Friday, Jan. 10, 1964

A Judas Goat

The Easy Life. Dust swirls, the camera whirls to follow a flashy type in a flashy car varooming through Rome on a sleepy summer morning. All at once the car skids to a stop, and the type hollers up at a young man watching him from a second-story window. "Ciao! Ha telefono?" The young man hesitates--should he reply to a passing stranger?

"S`i," he says at last, and the word sets in train the strange and affecting tale of this strange and brilliant Italian film, the hilarious and horrifying parable of a Judas goat who innocently leads a lamb to the slaughter.

"S`i," he says, and the flashy type (Vittorio Gassman) comes bounding upstairs to use the telephone. Turns out he's a gay and charming playboy on the sunny side of 40, a colorful drone who buzzes from mistress to mistress, job to job, meaning no harm but constitutionally unable to consider anyone but himself, any moment but now. The young man (Jean Louis Trintignant) is the typological opposite: a self-swallowing introvert who buries his life in his law books and doesn't even dare say hello to the girl he secretly loves.

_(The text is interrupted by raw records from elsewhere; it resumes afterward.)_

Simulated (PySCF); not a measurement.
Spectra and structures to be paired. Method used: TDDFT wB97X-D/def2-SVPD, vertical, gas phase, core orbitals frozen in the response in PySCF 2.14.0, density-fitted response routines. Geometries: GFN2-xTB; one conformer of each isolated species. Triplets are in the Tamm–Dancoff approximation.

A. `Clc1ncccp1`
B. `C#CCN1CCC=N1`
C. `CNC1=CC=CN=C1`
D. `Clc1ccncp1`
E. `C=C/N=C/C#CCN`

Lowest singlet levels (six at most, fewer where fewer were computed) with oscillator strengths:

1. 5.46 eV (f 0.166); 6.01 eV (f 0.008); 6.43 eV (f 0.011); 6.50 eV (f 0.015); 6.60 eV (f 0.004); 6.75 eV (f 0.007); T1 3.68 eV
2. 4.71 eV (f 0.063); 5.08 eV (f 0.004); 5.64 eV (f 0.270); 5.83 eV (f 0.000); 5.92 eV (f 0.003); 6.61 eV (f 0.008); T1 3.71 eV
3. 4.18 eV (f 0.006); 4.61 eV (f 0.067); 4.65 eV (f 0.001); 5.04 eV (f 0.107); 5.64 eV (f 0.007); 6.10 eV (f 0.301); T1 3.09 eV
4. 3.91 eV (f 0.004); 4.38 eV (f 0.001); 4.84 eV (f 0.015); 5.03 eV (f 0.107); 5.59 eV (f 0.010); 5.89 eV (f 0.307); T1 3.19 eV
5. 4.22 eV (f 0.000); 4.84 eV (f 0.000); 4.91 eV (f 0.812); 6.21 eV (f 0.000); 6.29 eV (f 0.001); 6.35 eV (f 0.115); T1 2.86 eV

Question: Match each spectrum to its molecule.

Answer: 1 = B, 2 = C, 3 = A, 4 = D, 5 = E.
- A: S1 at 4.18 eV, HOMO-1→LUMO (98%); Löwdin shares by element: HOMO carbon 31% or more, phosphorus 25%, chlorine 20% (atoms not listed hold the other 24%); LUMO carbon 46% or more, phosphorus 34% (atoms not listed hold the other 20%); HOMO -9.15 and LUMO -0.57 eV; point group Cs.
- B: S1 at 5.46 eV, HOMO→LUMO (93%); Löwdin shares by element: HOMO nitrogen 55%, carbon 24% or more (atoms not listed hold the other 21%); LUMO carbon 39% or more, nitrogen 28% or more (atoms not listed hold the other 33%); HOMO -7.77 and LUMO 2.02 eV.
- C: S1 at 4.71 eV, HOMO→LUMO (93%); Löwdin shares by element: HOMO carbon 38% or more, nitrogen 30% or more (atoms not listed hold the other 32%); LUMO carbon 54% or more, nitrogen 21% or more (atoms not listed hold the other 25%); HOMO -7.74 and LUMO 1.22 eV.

"What are you living for!" the playboy bellows, and drags him off for a spin in his sports car. The young man tries to resist but he cannot; the energy, the zest of the older man sweep him along like a leaf in a gale. Eighty, ninety, a hundred miles an hour and, mamma mia! no hands on the wheel! Two girls appear in a convertible; the playboy gives chase. The police roar after him; he flashes a government pass. Gas, cigarettes, food; the playboy orders but his companion pays. The young man objects to being used; yet at the same time he knows he is getting his money's worth. He is getting a shot in the arm, a transfusion of hot red blood from a vitality more abundant and intense than his.

With ruthless force the new life forces out the old. After 36 hours of it, the young man suddenly feels empty, light, free: free of the past, free of his own galling limitations, free of his existence even, free as a bird and like a bird he longs to spread his wings and fly, fly! "Faster!" he shouts into the shouting wind. "Go faster!" The playboy, catching his mood, laughs with a mad demonic exultation and pushes the pedal to the floor. Ninety, a hundred. "Faster!" Laughing, the playboy swings out to pass . . .

Up to that point, The Easy Life is one of the funniest pictures ever made in Italy--a picaresque podge of Don Quixote and La Dolce Vita, a Tom Jones with jetaway. Gassman is superbly absurd as a sex bomb stuffed with ravioli, and Director Dino Risi faultlessly paces and spaces the fun and games. In its whole intention, however, The Easy Life is clearly more tragic than comic. The party is over before the picture is over. The spectator lifts the last glass of champagne to his lips and finds it full of blood: the blood of a decent, bewildered boy who does not understand that every man must live his own life, no matter how dull it may sometimes seem; who does not understand that the easy life is essentially an easy death.